Improve User Experience in Enterprise Search Step By Step - Part IV - Relevancy Tuning by WordBreaker

We have been talking about XSL/XML for so long a time. Now we want to give relevancy a shot.

Hey, relevancy?

Yes, relevancy.

Relevancy is the most important thing for a search engine, more important than the page numbers it crawled, more important than the result update interval in most of the case - because users always look at the top results.

Relevancy is a very complex problem. It is affected by many factors, it is quite different in different languages. In this article, we will take English and Chinese for example. (I know a little German and Japanese as well but ...)

In this series we will go through wordbreaker, weighting, and other useful stuff. Because I'm now in a Karaoke party, I cannot describe everything in detail. I assume you already know how to deal with Bestbets and Did you mean feature. If you want to have some other information, please read Luca Bandinelli's multilingual whitepaper.

Wordbreaker

Wordbreaker is the first issue if you hate a search engine. although word breaking in Latin languages(English, Spanish, French, German, Dutch...) is much easier than that in other languages(Chinese, Japanese, Korean, Arabic...), it's still a boring thing to deal with.

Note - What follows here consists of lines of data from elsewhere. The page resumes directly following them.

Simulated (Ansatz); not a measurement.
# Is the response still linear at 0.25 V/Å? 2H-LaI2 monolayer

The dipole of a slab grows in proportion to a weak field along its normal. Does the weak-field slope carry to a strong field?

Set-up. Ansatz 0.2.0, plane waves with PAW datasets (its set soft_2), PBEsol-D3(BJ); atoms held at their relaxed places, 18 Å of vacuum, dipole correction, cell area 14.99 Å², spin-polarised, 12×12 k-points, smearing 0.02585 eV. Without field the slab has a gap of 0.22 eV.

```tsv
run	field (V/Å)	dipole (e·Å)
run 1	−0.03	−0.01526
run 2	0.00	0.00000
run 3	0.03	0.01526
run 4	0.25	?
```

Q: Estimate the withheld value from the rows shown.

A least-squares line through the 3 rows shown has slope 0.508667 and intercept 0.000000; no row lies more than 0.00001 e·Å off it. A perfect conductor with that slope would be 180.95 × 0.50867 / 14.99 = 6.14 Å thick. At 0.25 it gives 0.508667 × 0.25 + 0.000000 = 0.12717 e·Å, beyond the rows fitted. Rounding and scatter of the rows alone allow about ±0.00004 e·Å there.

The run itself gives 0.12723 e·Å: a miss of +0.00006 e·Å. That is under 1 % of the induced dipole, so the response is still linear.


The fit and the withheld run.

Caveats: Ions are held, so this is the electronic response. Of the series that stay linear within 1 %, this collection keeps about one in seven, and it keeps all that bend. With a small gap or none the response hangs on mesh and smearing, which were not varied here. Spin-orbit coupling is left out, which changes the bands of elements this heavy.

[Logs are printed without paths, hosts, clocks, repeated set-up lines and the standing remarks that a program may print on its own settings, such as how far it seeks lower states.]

MOSS/MSS comes with many wordbreakers, but sometimes you may not be very satisfy with them. Is there any 3rd party word breaker I can use? Yes, some Microsoft partners have quite a long history in delivering word breaking technology to production use. For example, Hylanda is a leading Chinese word breaking technology company. They did a pretty good Chinese wordbreaker for SQL Server 2000. Since we didn't change the interface of wordbreaker even in MOSS/MSS, it can be used directly here.

To change a wordbreaker, you need to do the following things.

a. Register the wordbreaker.

This depends on the installation manual of the wordbreaker:). But generally speaking, it should be something like this:

regsvr32 YourWordBreaker.dll

b. Get GUID string of your new wordbreaker. We will need it in the next step.

Search for your wordbreaker dll's name in registry, and you will find something located in CLSID branch. For example:

HKEY_LOCAL_MACHINE\SOFTWARE\Classes\CLSID\{4474fffd-da87-4116-9be9-874939d2bd04}

Copy this guid string for further usage.

c. Navigate to the branch of your language. Replace the values with your wordbreaker.

HKEY_LOCAL_MACHINE\SOFTWARE\Microsoft\Office Server\12.0\Search\Setup\ContentIndexCommon\LanguageResources\Default\YourLanguage

WBDLLPathOverride is the path of your wordbreaker dll. In my case, my wordbreaker is located at C:\Hylanda\HlChsBrKr.dll

WBreakerClass is the GUID string you just got.

snap119

Don't forget to restart your search service by net stop osearch, net start osearch. Then do a FULL crawl for all the content source. If the wordbreaker did the crawl job mismatch with the new installed wordbreaker, it will result a bad search result because of query time word breaking.

Sorry I can't post the images of search results, they are still in testing process. But I can tell you the improvement is HUGE.